Thursday, June 15, 2006

Soap Box

Yep, it's about time I get on my 'video games suck' soap box again. I'm sure you've all been just waiting for me to spout off again.
I recently received a link to an article by a well known parenting expert, John Rosemond. I'm not very well read on his stuff or familiar with all he says, but I agree with him at least on this article.
I've seen the behavior he writes about in my own children. Heck, I've even seen this behavior in the 'grown' men that I used to work with and manage at Microsoft Game Studios.
I know many if not most of you disagree with me on this. I'm really sorry we disagree and the next time your playing "KILL KILL KILL" or whatever the flavor of the month is I hope your not pretending the bad guys your blowing up are me. Cuz that would just be mean ;)

2 Comments:

At 10:21 AM , Blogger Okie said...

Nice article and I must say I neither totally agree nor disagree. There are definitely addictive qualities to video games, just as there can be addictive qualities to anything.
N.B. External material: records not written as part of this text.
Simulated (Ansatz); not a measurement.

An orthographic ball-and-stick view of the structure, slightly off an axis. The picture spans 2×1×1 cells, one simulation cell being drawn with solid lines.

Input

However, I do agree that video games often limit creativity and social skills rather than increasing them the way other childhood activities do such as building with blocks or playing outside.

I actually have each of the current gen video game consoles as well as some previous gen and handhelds. I have both adult and kid related games. The kids are absolutely banned from playing the adult games (and thanks to parental controls on newer systems, this is easier to enforce) and I have a personal ban on myself such that I will NOT play adult oriented violent or off colored games with them in the room...or (in most cases) awake.

The kids games we do have are (for the most part) structured to allow multiple players at the same time so that both of my boys can play at the same time. One of their favorites is Lego Star Wars which allows for co-operative single screen play in which they do develop some actual cooperation skills not only in solving the level, but also in actually playing nice together since they both have to coordinate movements in order to manipulate screen space and navigate the world.

Despite the numerous systems we do have at our house, we have set limits on video game play just as Rosemond indicates exists for households with TV watching. There are some days we're more lax than others and let them play for extended periods, but generally, the kids gaming sessions are fairly limitted in scope and we do "kick them off" for some outside or toybox playtime. Also, the rule stands that if any fighting happens, the game is shut off...no arguments.

I do agree that games should not be given to kids in an unsupervised, no-holds barred way. However, at the same time, I don't think games need to be completely withheld from children either. I think there are some moderately good skills that can be learned from certain games such as problem solving, cooperation and even minimal hand-eye coordination. However, I won't fully defend all games because there are plenty of games that are purely escapist and won't help kids learn or grow in any way. Just in the same way that many cartoons, movies or TV programs that kids watch often have no edifying value whatsoever (for this same reason, we limit TV time).

I grew up in a household and a neighborhood that ran rampant with Atari, Nintendo, Sega and other video game systems...and although all of the neighborhood kids could blast through Super Mario Bros in record time, we also had adventures galore running around the neighborhood, climbing trees, building worlds in sandboxes and having non-electronic fun.

I hope for the same type of balance with my children. The biggest problem I have with the external activities is the way the world has changed. It's hard to feel comfortable letting my kids go from house to house in the neighborhood or even ride their bikes around the block. Even in my "sleepy" Bountiful, our neighborhood has had a handful of breakins this past year (both daytime and nighttime) as well as attempted child abductions and child molestations.

There are a couple of sets of parents that share the same view of parenting as my wife and I do, but sadly the majority of the parents seem to be classic examples of Rosemond's criticism in that they rely on TV or video games too much...or worse so, they just let their children run free with no guidelines, rules or supervision at all.

So don't worry, despite the length of my reply, I won't be flaming your post. On the contrary, I agree with it to the extent that raising a child must be done with supervision and discretion in all things and that every parent should be wary of what their child is doing and be sure to ensure variety and opportunities for growth and creativity rather than stagnation and complacency.

 
At 9:40 AM , Blogger Mike said...

So this guy gets one letter from some freaky parents about how video games have totally ruined their children and he actually dares to say "I told you so!"?

From the article:
"Furthermore, their children have very few toys and those they do have are traditional and promote creative play..."

Right. Exposing the Amish to video games may be problematic at first.

Okie is correct. It's about PARENTING. It's ALWAYS ABOUT PARENTING. We both have kids, that if left to their own, would play 24/7. We don't let them, we choose what they can and cannot play, and boom... a 3.9 gpa through Junior High School! Articles like this burn me up for their simplicity.

I could use the same argument with books. Would you let your kids sit around all day reading raunchy violent crap filling their heads with trash, allowing their muscles to atrophy due to no physical play? TV all day? Of course not.

There are many decent video games today that require a high level of concentration, creativity, and manual dexterity. Parents who are involved prohibit the crap and time spent playing.